Dune is the latest science fiction epic from acclaimed director Denis Villeneuve. After starting his career making psychological dramas/thrillers such as Maelstrom, Incendies, Prisoners, Enemy, and Sicario it seems Villeneuve has fully embraced the science fiction genre with his latest films Arrival, Blade Runner 2049 and now Dune. Dune is based on the legendary novel from Frank Herbert, of which there have been two attempts to translate the book to film. David Lynch tried and failed and Alejandro Jodorowsky’s version sounded like it was much too ambitious for studio executives at the time, it ended up never being made. It has often been claimed that the book is simply unadaptable due to its extremely dense material. Still, in today’s world of franchise film domination its a tad surprising that there has only been a couple of attempts to translate this book to the screen giving its cult following.

Dune features a star studded cast including Timothee Chalamet, Zendaya, Rebecca Ferguson, Oscar Issac, and Jason Mamoa. It also features the on screen reunion of Javier Bardem and Josh Brolin who both starred and played adversaries in the Coen Brothers No Country For Old Men. Villenauve even makes a playful gesture of this by adding some dialogue between the two to get a chuckle from the audience.

Dune takes place on the desert planet Arrakis where in the beginning the “outsiders” , the harkonnens control the planet as well as spice production. The fremen, who are native to the planet, are bitter adversaries with the harkonnens and are engaged in warfare constantly. Duke Leto of House Atreides who is the ruler of the ocean planet Caladan, is assigned by the Padishah Emperor Shaddam Corrino IV to replace House Harkonnen as fief rulers of Arrakis. Leto is intrigued to become ruler of Arrakis due to its overabundance of spice which is the most valuable resource in the universe. Little does he know Shaddam intends to have House Harkonnen stage a coup to retake the planet, eradicating House Atreides, whose influence threatens Shaddam’s control. In the heat of battle, Duke Leto’s son Paul Atreides must confront his personal doubts and prove to be the chosen one that he is claimed to be.

The obvious comparison to Dune would be Star Wars which both feature a messiah like figure whose job is to save the universe. In Star Wars we have Luke Skywalker, in Dune Paul Atreides. But what makes it so glaringly obvious is the location where both films are shot. The choice of filming this science fiction epic in the dessert may make Star Wars fans think Dune simply copied the original trilogy but remember Dune was written before George Lucas even made his first feature film. A interesting fact is when Villeneuve began scouting for locations for Dune he was hellbent on filming in Wadi Rum, Jordan which hilariously enough Star Wars: The Force Awakens was already filming in the same location. There are a couple of other similarities that I will touch on later but for now let’s just talk Dune.

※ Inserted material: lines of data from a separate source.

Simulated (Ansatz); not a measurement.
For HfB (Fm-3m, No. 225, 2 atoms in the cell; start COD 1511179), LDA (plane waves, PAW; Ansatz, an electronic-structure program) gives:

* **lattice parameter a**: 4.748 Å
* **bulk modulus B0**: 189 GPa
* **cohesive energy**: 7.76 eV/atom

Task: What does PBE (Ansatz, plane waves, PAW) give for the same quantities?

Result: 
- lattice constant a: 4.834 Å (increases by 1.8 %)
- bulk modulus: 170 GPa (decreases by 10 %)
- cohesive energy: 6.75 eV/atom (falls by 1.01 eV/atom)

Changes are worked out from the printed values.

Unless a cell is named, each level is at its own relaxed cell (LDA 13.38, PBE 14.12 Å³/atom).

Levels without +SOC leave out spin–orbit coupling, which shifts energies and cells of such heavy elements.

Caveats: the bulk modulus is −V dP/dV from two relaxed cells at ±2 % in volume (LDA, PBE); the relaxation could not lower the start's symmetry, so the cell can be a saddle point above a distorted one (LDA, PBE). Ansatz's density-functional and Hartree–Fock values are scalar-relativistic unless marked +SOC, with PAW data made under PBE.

Dune excels mostly in its set design with extremely elaborate sets that were so necessary to help with the worldbuilding that Villeneuve was going for and that the book demands. Production designer Patrice Vermette has been Villeneuve’s right hand man for much of his career, working with him on Enemy, Prisoners, Sicario, and Arrival. Another strong suit of the film is its visual effects. Villeneuve like his colleague and fellow huge blockbuster spectacle driven director Christopher Nolan is known for using practical effects. In other words he uses visual effects only to enhance what is on the screen, there is no green screen and CGI is not used as a crutch. There are scenes in this film that make one wonder how it was possible to film them, taking into consideration that almost no green screen was used at all. A surprisingly quiet but solid performance is Hans Zimmer’s score which is way down the list in terms of his best work but at times amplifies scenes and never disrupts them with overbearing film music.

The performances from the cast are all mostly fine, with Rebecca Ferguson and Sharon Duncan Brewster being the stand outs. While watching the film I couldn’t decipher if Chalamet just gave a underwhelming performance or if Villeneuve’s Paul Atreides was intentionally stoic, monotone and lifeless. Regardless, Timothee Chalamet’s performance as Paul Atreides is almost as bad as Hayden Christenson’s Anakin Skywalker, or Keannu Reeves’s Neo. While I bring up Star Wars and the Matrix it is important to note those films accomplish much of the same as Dune. They are science fiction spectacles with great visual effects but children’s book story lines. The chosen one saving the universe is so overused and recycled its maddening. when do audiences just get sick of watching the same thing over and over again?